This post originally published by Chris Deptula on Tuesday, October 27, 2015
I recently attended the Strata-HadoopWorld conference in NYC. I have been attending this conference for the past few years and each year a theme emerges. A few years ago it was SQL on Hadoop, last year was all Spark. This year there was a lot of buzz about streaming and continuous data ingestion. Although often presented as different topics, the line between these concepts is blurring.
To simplify, streaming means working with queues of events that are constantly flowing via a messaging system. Continuous ingestion is used more broadly and is the process of continuously ingesting from any data source, whether that be processing a file as soon as it is received, monitoring the database for new inserts, or streaming from a message queue.

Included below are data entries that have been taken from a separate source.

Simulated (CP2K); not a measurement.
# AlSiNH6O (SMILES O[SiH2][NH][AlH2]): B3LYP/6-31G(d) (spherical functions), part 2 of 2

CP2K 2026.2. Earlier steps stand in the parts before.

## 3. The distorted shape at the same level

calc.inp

One of the challenges with continuous ingestion is making data immediately available for analytics in a performant manner. For smaller amounts of data this can often be done using RDBMS’; however, for Big Data more complexity is required. Cloudera is trying to solve some of these challenges with Kudu; however, Kudu is still in beta and should not be used in production. Shortly before Strata-HadoopWorld, I started working on a demo for PentahoWorld using an architecture that solves this problem.
Before we go any further, let’s take a step back and explain the use case for our Pentaho World demo of real time analytics. I wanted to build a system that ingested a stream of tweets about the conference in real time while also making them available for analytics. The analytics are presented using a Pentaho CDE dashboard and Mondrian cube for slicing and dicing in Pentaho Analyzer. For the dashboard I performed a bit of Natural Language Processing on the tweets to determine their sentiment, and then made both aggregate metrics and individual tweets available as soon as the tweet was received. For the Pentaho Analyzer slice and dice capabilities, I allowed the data to be slightly older (not real time), but did update the underlying cube frequently.
How did I do this? At a high level I built a Pentaho Data Integration (PDI) transformation that acted as a daemon. This transformation used the Twitter Streaming API to get a continuous stream of tweets with the #PWorld15 hashtag, and does not stop processing new data until the transformation is manually stopped. I then used the Stanford Sentiment Analysis plugin for PDI to calculate the Wilson Sentiment of the tweet, before writing this data into MongoDB.
For the cube, Pentaho Analyzer requires a SQL interface to the data. It is true, that this could be solved by using PDI’s data service capability, which allows you to use SQL to query the results of a PDI transformation. However, the “PDI as a data service” option has a limitation in that the output data from the transformation must be able to fit in memory -- not practical for Big Data. Instead, I extended the transformation that I used to stream the data from Twitter into MongoDB to also write the data to Hadoop/HDFS. This enabled me to expose the data via Impala into the SQL interface Pentaho Analyzer requires.
Brilliant! But, there was a catch. In Hadoop, a file is not readable until the file handle has been closed. If I never close the file because my transformation is constantly running, then the data would never be available to query. I could have written a file for every record, but this would have resulted in way too many small files and would have been detrimental to performance. Instead, I used the Transformation Executor step in PDI to group the tweets into 10 minute chunks, and then wrote one file every 10 minutes.
Once I had all of this figured out and working, I tested and encountered yet another problem. Tweets have new lines and lots of special characters. Storing the data in a plain text file was going to be a challenge. The good news is there are better file formats for Hadoop than plain text files, such as Avro and Parquet. So, instead of using text files, I used the Pentaho Consulting Labs Parquet Output step. This had the dual benefit of easily handling new lines and special characters while also improving the underlying performance of Cloudera Impala queries.
Finally, I created a few Impala tables and a Mondrian cube, and solved my problem. I was able to stream tweets in real time through Pentaho to make them immediately available in a dashboard, and, with a modest delay, also have them available for slice and dice analytics.